Release: Bailed-Out Banks to be Barred from Replacing Laid-Off Americans with Skilled Foreign Workers

WASHINGTON, February 13 – Senate and House negotiators agreed to prohibit banks and other firms that take taxpayer bailouts from replacing laid-off U.S. workers with lower-paid foreign workers.

The proposal by Senators Bernie Sanders (I-Vt.) and Charles Grassley (R-Iowa) was added to the economic recovery package in the Senate.  A conference committee retained the provision in the version of the bill that is expected to win final congressional approval later today.

An investigation by The Associated Press found that a dozen banks now receiving more than $150 billion in bailouts requested visas for more than 21,800 foreign workers over the past six years to replace laid-off American employees. The same banks announced at least 100,000 job cuts in recent months. 

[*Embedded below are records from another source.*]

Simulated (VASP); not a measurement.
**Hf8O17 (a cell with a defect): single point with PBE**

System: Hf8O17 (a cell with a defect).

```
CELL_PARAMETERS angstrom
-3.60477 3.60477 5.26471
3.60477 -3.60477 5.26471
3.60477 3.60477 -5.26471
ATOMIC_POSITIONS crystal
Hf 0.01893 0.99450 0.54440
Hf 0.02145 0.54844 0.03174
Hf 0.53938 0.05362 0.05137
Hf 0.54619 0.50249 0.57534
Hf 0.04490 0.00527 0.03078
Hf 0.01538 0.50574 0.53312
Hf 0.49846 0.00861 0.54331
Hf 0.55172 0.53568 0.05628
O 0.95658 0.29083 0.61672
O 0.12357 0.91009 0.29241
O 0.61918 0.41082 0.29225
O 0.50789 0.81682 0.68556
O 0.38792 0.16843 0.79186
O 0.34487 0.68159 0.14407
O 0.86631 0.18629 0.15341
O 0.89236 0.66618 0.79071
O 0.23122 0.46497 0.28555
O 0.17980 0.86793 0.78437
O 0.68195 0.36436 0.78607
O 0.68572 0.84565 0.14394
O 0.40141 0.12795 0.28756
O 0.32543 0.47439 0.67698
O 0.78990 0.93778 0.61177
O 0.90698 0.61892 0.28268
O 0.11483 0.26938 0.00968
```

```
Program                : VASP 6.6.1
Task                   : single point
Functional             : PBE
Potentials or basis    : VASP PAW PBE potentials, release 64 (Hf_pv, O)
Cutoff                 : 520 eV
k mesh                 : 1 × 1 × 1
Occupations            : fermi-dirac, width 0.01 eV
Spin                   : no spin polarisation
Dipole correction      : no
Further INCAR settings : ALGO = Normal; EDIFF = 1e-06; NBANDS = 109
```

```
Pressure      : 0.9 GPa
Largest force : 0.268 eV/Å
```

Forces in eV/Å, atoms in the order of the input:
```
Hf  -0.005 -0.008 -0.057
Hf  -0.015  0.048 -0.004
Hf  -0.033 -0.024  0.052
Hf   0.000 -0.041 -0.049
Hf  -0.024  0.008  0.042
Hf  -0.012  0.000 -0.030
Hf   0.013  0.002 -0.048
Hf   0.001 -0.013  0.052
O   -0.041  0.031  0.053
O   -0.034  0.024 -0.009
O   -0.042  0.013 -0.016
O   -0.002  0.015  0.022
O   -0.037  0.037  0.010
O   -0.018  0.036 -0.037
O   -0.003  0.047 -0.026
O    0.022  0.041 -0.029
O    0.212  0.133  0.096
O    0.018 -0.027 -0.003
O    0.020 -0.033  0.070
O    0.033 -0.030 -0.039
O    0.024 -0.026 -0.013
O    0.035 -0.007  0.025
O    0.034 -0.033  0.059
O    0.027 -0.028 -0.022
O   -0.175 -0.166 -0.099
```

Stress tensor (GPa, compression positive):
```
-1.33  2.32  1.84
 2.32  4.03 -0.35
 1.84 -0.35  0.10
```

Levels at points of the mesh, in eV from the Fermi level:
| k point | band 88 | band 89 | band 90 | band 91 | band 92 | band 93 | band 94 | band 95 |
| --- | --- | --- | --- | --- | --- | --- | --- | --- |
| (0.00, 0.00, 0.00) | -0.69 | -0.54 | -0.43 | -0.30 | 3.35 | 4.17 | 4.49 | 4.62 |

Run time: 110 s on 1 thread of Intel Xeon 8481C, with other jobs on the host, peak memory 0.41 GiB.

The measure would require the bailed-out banks to hire only Americans for two years, unless they could prove they were not replacing laid-off Americans with guest workers.  Because the banks have announced mass layoffs, the measure would effectively place a moratorium on the H-1B visa program.  

“With thousands of financial services workers unemployed, it is absurd for banks to claim they can’t find qualified American workers,” Sanders said.

“While we are suffering through the worst economic crisis since the Great Depression, the very least we can do is to make sure that banks receiving a taxpayer bailout are not allowed to import cheaper labor from overseas while they are throwing American workers out on the street.”

In addition to banks, the Sanders-Grassley provision also restricts the hiring of guest workers at any other firms that receive funds under the Troubled Asset Relief Program or from emergency loans made by the Federal Reserve.